What a rare treat it is to revisit Pacific Overtures, a musical that, despite the near-deification of Stephen Sondheim over the years, has not seen professional production in these parts since its troubled 1975 pre-Broadway tryout. It is a tribute to Sondheim that, regardless of the musical’s complete absence from Boston stages, the intricate, Japanese-tinged score is familiar — and ravishing. Moreover, it is well enough sung to induce prickles and a smile at North Shore Music Theatre, in a sturdy if not exquisite revival that’s the joint effort of NSMT, Cincinnati Playhouse, and Atlanta’s Alliance Theatre, whose associate artistic director, Kent Gash, is at the helm. Of the show, that is, not of the American warship whose fire-breathing 1853 arrival in Kanagawa drags feudal, isolated Japan into a world of bullying nations whose mouths are as wide open as baby birds’ and clamoring for Sony.

Perhaps the most audacious gambit of Sondheim and director Harold Prince, who began reinventing the American musical with the 1970 Company, Pacific Overtures deals not with hearts and flowers and Oklahoma but with the forcible opening of Japan to trade with Western nations. It takes its title directly from the diaries of Commodore Matthew Perry, who was at the helm of the boats that barged into Japan on a mission to deliver a missive from then-president Millard Fillmore. In the play, the Japanese, who had banned foreign "barbarians" from their soil 250 years earlier, turn a blind eye to the inevitable, work out an ingenious scheme to placate the courteously threatening Perry and his expedition, and expect everyone to go away. Instead, in the amusing "Please Hello," which burlesques national as well as musical stereotypes, they find themselves barraged by a UN of merchant invaders.

John Weidman’s book, though revised for a 1984 Off Broadway revival that did better than the Broadway original (which lasted only 193 performances), is still stiff. It grafts a skeletal human story onto the historic progression that is the play’s true subject; we see public events from the point of view of a low-ranking samurai appointed to repel the Americans and from that of an Americanized fisherman who in the end cleaves to tradition. But though the musical carries a heavy conceptual club, Prince’s original notions — to demonstrate the modernization of the "Floating Kingdom" via a melding of kabuki, noh, and Broadway stylization and to portray events from the Japanese point of view — remain striking. And Sondheim’s score, fashioned on the Orient’s pentatonic scale, is among his catchiest and most melodious, albeit punctuated by some atonal chanting. One hardly needs to point out that, given the US’s current barge-in policy, the show’s wry portrayal of clashing cultures — with the Americans at first depicted as kabuki-style demons and the Japanese eventually taking to bowler hats — is timely.

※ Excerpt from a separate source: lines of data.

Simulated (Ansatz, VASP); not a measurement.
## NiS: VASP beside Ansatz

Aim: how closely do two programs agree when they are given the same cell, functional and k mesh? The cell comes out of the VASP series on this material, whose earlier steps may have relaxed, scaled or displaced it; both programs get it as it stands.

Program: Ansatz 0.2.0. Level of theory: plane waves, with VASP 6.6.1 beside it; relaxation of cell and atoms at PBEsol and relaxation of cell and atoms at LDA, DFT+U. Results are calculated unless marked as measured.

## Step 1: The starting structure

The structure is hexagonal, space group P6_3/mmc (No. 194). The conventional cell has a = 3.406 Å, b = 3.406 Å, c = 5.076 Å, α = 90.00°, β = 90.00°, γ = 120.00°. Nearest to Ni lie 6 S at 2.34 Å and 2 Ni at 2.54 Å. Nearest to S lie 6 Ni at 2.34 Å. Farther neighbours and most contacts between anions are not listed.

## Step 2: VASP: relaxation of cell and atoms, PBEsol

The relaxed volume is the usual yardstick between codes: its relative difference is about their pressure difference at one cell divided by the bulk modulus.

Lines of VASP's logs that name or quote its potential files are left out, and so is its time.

Prince’s production was extremely beautiful — though a financial failure, it won Tonys for sets and costumes as well as the New York Drama Critics Circle Award for Best Musical. Gash’s, which had to be restaged for NSMT’s theater in the round, is necessarily skimpier on sets, but the kimonos are sumptuous and the kabuki effects graceful. Moreover, the all-male Asian cast (two women serve as kurogos, moving set pieces, robing the characters, and manipulating the animated puppet emperor; they don’t show their faces until the hectic, pulsing finale) manages a combination of stylization and believability that keeps the proceedings from turning into The Mikado–meets–La Cage aux Folles. The female characterizations, especially Allan Mangaser’s of Tamate, the young wife who dances to the haunting "There Is No Other Way," are not only convincing but moving.

Stephen Eng is a somewhat androgynous Kayama, the samurai who falls for high tea and the bowler hat. Raul Aranas is a commanding Reciter, delivering the commentary haikus with irony. Billy Bustamante makes flashy work of Perry’s first-act-ending "Lion Dance," a number that encapsulates the musical’s theme, moving from percussive kabuki tradition to drum-major struts and quotations of George M. Cohan. Mikio Hirata combines deference with dragon lady as the mother of the weak Shogun, slowly and politely poisoning her son to the rhythmic tune of "Chrysanthemum Tea." And Alan Muraoka, Randy Reyes, and Erwin G. Urbi harmonize well on the complex and gorgeous "Someone in a Tree," which makes the point that, like a tree falling in the forest, history doesn’t happen unless someone takes it in.